Well since those early days (a lifetime ago) tapioca or ‘frogspawn’ hasn’t featured in my life at all….until twice in the last few days!
The first time was on a walk around our local Lago Endine. This small lake is a designated conservation area, a little ‘green pearl’ in the Cavallina Valley near Bergamo where power boats have been banned and the water is clean and tranquil, perfect for swimming and fishermen alike … or nature lovers like me.
On my walk I could hear the sound of either frogs or toads croaking in the rushes and asked a fisherman which they were. He confirmed they were toads and then pointed to what I thought was duck poo on the edge of the lake, telling me that it was in fact toad-spawn. Memories suddenly flooded back of those past meals of tapioca pudding and honestly it looked so similar, I almost just needed a dob of jam on the top and a spoon!
Thankfully the fisherman snapped me out of this strange fantasy by telling me that the lake is known (mainly among locals and amphibian lovers) for its Toad Migration.
Come springtime he continued, thousands of “bufo bufo” (the “common toad”) come out of their hibernation in the mountains and rush headlong down to the lake for copulation and spawning (that stretched my knowledge of the Italian language).
The only snag, for the toads, is that before hopping into the lake – sometimes already in couples and ‘in flagrante’ (his miming of this was interesting), they have to cross a busy road. The number of deaths started to cause alarm amongst the local conservation chapter so barriers were built to prevent the toads from reaching the road. Volunteers would then go out to collect the toads and carry them safely across the road and into the lake. Rather an act of love I thought.
The second time I came across tapioca was shopping in Bergamo. I say shopping loosely, as it was during lockdown and there was hardly anyone around or very few shops open. However it was fun just exploring the city again.
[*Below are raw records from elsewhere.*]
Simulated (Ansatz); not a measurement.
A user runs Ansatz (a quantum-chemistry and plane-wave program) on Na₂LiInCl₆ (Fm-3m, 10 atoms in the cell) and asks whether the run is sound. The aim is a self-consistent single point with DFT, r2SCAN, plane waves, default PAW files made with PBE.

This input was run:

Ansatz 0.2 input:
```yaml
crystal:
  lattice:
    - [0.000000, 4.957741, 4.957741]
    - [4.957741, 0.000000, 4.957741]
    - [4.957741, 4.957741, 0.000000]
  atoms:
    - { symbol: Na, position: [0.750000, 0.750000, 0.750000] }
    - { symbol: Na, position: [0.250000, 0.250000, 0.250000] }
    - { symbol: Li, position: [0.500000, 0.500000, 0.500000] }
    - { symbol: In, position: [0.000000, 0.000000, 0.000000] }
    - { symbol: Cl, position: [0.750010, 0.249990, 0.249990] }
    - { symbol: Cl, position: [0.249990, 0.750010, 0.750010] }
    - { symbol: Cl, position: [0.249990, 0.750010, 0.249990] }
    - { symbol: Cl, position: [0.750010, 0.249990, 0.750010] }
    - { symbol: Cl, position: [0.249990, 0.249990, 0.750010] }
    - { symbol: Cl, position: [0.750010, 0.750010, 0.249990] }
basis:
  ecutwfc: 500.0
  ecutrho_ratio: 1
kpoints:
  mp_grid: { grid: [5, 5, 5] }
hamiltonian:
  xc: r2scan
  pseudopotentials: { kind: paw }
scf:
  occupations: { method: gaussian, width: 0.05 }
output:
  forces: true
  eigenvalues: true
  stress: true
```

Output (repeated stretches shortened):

There are two parts to Bergamo: ‘Città Alta’ the medieval upper town and ‘Bergamo Basso’ the more modern lower town. The upper town is surrounded by massive sixteenth century Venetian walls which are magnificent to see and are now a UNESCO World Heritage Site.
After strolling through the medieval streets of Citta Alta, I finished with a luxurious rose petal ice-cream and headed down on foot to the lower town. It was on my ambles along the main shopping street where I spotted a new and very un-Italian bar called “Taiwan Bubble Tea”.
I’d heard of Bubble Tea or ‘Boba’ but I really had no idea exactly what it was. Turns out it’s a sweet drink made of …yes, tapioca!
Bubble Tea is, as it suggests, a tea-based drink and has its origins in Taiwan in the early 1980s. It is served either as a clear or milky tea and comes with tapioca balls or ‘boba’ which are starch balls made from the South American root vegetable, cassava or yucca.
I tried a glass of course and enjoyed the slightly chewy slipperiness of the tapioca pearls, I thought it was fun…. but for me personally it was way too sweet. In fact I’ve read on more than one review that some of them can contain up to 400 calories and about 50g of sugar.
A bubble tea is basically made by making some strong black or green tea, adding milk or non-dairy milk if you want a creamy version and stirring in whatever flavourings and sweeteners you want – these are varied and can include taro, chocolate, almond, lavender, coffee, fruit syrups such as peach, strawberry, lychee ….the choice is endless!
Then the whole thing is given a good hearty shake to make it frothy. A large scoop of cooked tapioca pearls is spooned into a glass, the frothy mixture poured on top and then it’s served – either cold or hot.
Because of the small frothy ‘bubbles’ on the top and the larger ‘bubbles’ or tapioca pearls at the bottom, the drink became known as ‘Bubble Tea’. Hugely popular in Asia, Bubble Tea shops have gained popularity in the U.S. and now seem to be springing up here in Italy.
I wanted to make a healthier bubble-type drink and as I couldn’t find tapioca, I’ve improvised with chia seeds which do give a slightly bubbly sensation. I also haven’t used tea, but have made it with water, lemon juice and chia seeds for the mini bubbles, with fresh raspberries to add for the larger ‘bubbles’!
RECIPE: RASPBERRY BUBBLE-STYLE DRINK
My version is inspired by a Persian rosewater drink and you could certainly add rosewater…or not. Either way it’s wonderfully refreshing and refreshingly healthy!
For one glass:
2 tbsp chia seeds*
1 tbsp lemon juice
1 tbsp raw honey
2 tbsp mashed fresh raspberries
Few whole raspberries
(1 tbsp rosewater, optional)
Stir the chia seeds, lemon juice, honey and mashed raspberries into the water and allow to sit for about an hour (or overnight if you prefer) to allow time for the seeds to swell. Stir in the whole raspberries and serve. You could of course add whatever fruit you like.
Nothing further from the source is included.